Is __threadfence(); useful at all?

like even if we make the __threadfence() call, we just ask all the values in shared to be available globally.
Does that mean if in a thread, after some operations, I call __threadfence(), then the execution will halt until the data is written back to global?
If this happens, is it not providing control synchronization?
Also if anyone could provide me with some reference as to hoe threadfence is implemented in assembly.
Thank you.

threadfence primarily affects ordering of visibility. It does not directly affect whether a change is visible or not. Therefore, no, it does not halt execution until something is visible.

Ordering means that, if a thread:

  • makes a change A to a global or shared item
  • executes a threadfence
  • makes another change B to that global or shared item

then there is no possibility that another thread will be able to read that item and observe B, and then later read that item and observe A.

I can assure you that guarantee is useful, in some cases. A typical example might be the threadfence reduction cuda sample code.

I’ve explicitly tried to steer clear of visibility itself. That is a more complicated topic.

Note that this isn’t a thorough or exhaustive description of threadfence. For that I refer you to the programming guide already linked.

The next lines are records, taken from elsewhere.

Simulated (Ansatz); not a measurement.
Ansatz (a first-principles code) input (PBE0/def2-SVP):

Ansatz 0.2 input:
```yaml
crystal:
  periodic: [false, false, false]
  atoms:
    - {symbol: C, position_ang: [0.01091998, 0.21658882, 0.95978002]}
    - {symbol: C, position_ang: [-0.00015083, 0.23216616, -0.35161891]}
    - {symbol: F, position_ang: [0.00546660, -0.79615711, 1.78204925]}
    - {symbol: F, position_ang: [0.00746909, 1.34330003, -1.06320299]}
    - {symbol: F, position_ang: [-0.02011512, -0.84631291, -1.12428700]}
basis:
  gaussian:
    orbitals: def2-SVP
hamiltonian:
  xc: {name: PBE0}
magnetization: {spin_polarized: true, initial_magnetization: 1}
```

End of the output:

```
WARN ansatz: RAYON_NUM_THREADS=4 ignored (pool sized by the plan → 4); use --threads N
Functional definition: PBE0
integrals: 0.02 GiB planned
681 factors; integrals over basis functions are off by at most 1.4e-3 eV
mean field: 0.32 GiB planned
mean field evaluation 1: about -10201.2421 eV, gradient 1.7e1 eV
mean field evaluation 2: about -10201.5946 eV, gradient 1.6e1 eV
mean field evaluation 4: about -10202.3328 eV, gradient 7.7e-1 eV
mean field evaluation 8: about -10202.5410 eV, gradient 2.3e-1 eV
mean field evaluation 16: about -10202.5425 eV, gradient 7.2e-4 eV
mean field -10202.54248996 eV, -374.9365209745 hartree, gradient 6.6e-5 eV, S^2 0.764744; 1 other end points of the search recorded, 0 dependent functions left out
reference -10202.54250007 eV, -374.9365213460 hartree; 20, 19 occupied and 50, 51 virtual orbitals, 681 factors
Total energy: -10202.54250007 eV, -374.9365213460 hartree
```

The verbiage might be a little different depending on what case you have in view. For example, the threadfence reduction sample code is using threadfence to order access/visibility to separate locations in global memory. That guarantee would be worded somewhat differently.

1 Like

But then why would I bother using a threadfence? Why not just use syncthreads() or just declare the variable as volatile?
Is there any example of this being put to a non trivial use?
Thank you.

I suggest reading the programming guide sections on volatile, threadfence, and syncthreads, before going any further.

Certainly, if you need to use a syncthreads for some other reason, there is no need to use threadfence immediately prior to it. syncthreads already includes the semantics of threadfence, which you can discover by reading the programming guide.

However, if you read the programming guide, you will discover that syncthreads is both a memory barrier (the ordering stuff that we have been discussing so far, as well as an execution barrier. Should you arbitrarily stick an execution barrier in your code if you don’t need it? I wouldn’t.

volatile has the effect of causing any global read or write to that pointer to not be cached in the L1. Generally speaking this would be a global effect. That means volatile would typically be applied to a pointer passed to the kernel, and affects all kernel access. This is a heavy hammer, because this is potentially going to slow down every access to that location. If you only need a barrer (i.e. ordering guarantee) at a specific point in your code, if it were me, I would not want to penalize performance throughout a kernel to have an ordering guarantee at a specific point. I’m also not sure about the semantics of volatile with respect to memory ordering in the weak memory model. I’m not sure it offers the same guarantee as threadfence, unless perhaps you use it “everywhere”. Again, not what I would do. Do as you wish, of course.

could you come up with a scheme where you declare a local pointer as volatlle just at the point you need it? Perhaps, I don’t know. I’ve not ever been desperate to try to use volatile instead of threadfence. Why not use whichever one expresses the semantics you think you need?

If the threadfence reduction sample code is trivial, I don’t have any further suggestions. I personally think it elegantly shows a sensible use, and also elegantly shows how threadfence is preferred there over other methods.

The semantics of threadfence, syncthreads, and volatile are not all identical or interchangeable. Use whichever seems best to you. I don’t see a particular need to defend threadfence and am unlkely to mount any further defence. Use whichever seems best to you.

I apologize if my follow up question seemed rude. That was not my intension. I am new to the forum and appreciate your answers. I am also new to cuda and parallel programming as a whole and therefore did not understand some parts.